Writing is both my best friend and my nemesis.
When I write from the heart and the words are flowing, it is cathartic and healing. It is relief and expression and an unburdening of a full spectrum of emotions. It is fun and crazy and entertaining. It is nourishing and refreshing and leaves a feeling of accomplishment and success. It is orderliness and clarity and stability. There is a security to be found when the words are easy.
With life, if I haven’t journaled it, I haven’t properly processed it.
With problems, the act of committing them to paper somehow makes them instantly more manageable, and they may even cease to be problems once I’ve finished outlining them in word form.
With joys, they are recorded forever, waiting for me to pick up and re-read and remember, memories to bask in whenever I want; I no longer have to worry about forgetting them because the words are eternal, captured and chronicled.
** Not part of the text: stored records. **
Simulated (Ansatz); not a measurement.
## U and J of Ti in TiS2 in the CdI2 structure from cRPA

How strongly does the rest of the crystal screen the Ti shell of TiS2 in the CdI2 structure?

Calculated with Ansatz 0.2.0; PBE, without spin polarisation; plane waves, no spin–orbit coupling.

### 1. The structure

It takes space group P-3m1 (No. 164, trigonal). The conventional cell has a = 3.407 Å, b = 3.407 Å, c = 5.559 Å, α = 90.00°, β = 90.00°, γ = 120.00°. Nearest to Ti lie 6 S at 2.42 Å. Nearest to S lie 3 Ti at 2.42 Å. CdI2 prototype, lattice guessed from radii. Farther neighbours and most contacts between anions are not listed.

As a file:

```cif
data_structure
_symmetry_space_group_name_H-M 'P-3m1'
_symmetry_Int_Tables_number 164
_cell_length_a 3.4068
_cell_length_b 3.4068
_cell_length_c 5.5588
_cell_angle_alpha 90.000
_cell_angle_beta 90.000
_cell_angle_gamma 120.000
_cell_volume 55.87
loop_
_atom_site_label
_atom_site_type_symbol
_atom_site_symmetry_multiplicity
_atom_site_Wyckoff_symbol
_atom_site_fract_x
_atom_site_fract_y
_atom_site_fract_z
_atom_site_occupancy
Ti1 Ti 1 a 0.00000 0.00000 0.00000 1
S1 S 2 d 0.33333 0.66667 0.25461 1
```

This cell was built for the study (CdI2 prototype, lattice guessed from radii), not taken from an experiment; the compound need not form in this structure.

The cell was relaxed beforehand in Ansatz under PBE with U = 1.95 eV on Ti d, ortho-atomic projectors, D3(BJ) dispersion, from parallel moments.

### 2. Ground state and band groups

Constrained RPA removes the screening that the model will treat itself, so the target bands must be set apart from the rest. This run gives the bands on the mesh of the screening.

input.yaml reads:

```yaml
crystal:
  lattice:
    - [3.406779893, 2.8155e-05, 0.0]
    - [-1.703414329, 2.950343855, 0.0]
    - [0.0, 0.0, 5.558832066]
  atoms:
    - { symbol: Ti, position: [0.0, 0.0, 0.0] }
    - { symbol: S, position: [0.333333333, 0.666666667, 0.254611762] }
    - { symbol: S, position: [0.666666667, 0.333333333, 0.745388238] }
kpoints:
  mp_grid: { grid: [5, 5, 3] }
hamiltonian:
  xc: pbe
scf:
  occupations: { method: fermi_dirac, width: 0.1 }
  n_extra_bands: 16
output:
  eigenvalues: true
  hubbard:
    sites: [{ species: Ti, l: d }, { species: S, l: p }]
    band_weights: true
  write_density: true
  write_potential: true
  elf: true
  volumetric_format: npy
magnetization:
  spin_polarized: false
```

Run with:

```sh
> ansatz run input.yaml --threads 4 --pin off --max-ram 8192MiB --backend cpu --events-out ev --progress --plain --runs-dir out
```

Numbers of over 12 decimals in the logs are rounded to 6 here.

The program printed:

Yet when I feel the pressure of a deadline or the pressure to meet an expectation and the words are not there… that is when my nemesis rears its ugly head and writing becomes a chore and an irritating challenge. I don’t know what to say, don’t know if I’m up to it, don’t know how to start or if I’ll be able to pull it off.
The reason this hurts so much and chafes so hard is because when this happens, it takes my favorite form of creative release and holds it captive. The ransom note reads something like this:
Forget about enjoying your craft until you meet this deadline. The ransom to get your mojo back is too steep to think of paying in any form other than prolific and perfect words. So get busy.
I can try to ignore it, allowing a few days to pass without writing. I can pretend I’m not a writer, that my brief foray into writing was just a fling, an adventure for the heck of it, just a temporary dipping of my toes into water that became too cold. I can tell myself that I’ll get back to it someday. That it’s no hurry and the magic will be back tomorrow and I’ll be fine until it returns. That I’ll find other interests.
And with the passing of those few days, my nemesis grows stronger and begins breathing fire. It is a dragon now, clawing his way around my insides, taunting me with evil chuckles and never letting me forget that I need to write. That writers write and authors deal in words, and I have a deadline. Too bad you’re not up to it.
Until finally, I break. I give in. I just start.
And I find that although I had no words, the words came. When I thought I’d dried up and hit a wall and run out of options, they trickled in, finding cracks in the surface and tunneling an alternate route that leads me out of this dark and lonely and frustrating and wordless place. Like the friends they are, they shuffle and grasp and renovate and polish and organize until they have my thoughts and the last few days of silence cataloged and sorted into a place of clarity.
In spite of not knowing, once I committed to starting, once I popped the cork on the bottle, the pressure was released. The dragon went from rumbling to purring, and the words began to tumble out. It must be all be in the starting.
And it makes me think they must have been there all along, that fire inside, fueled by the dragon who is both my best friend and my nemesis. For what is the one without the other?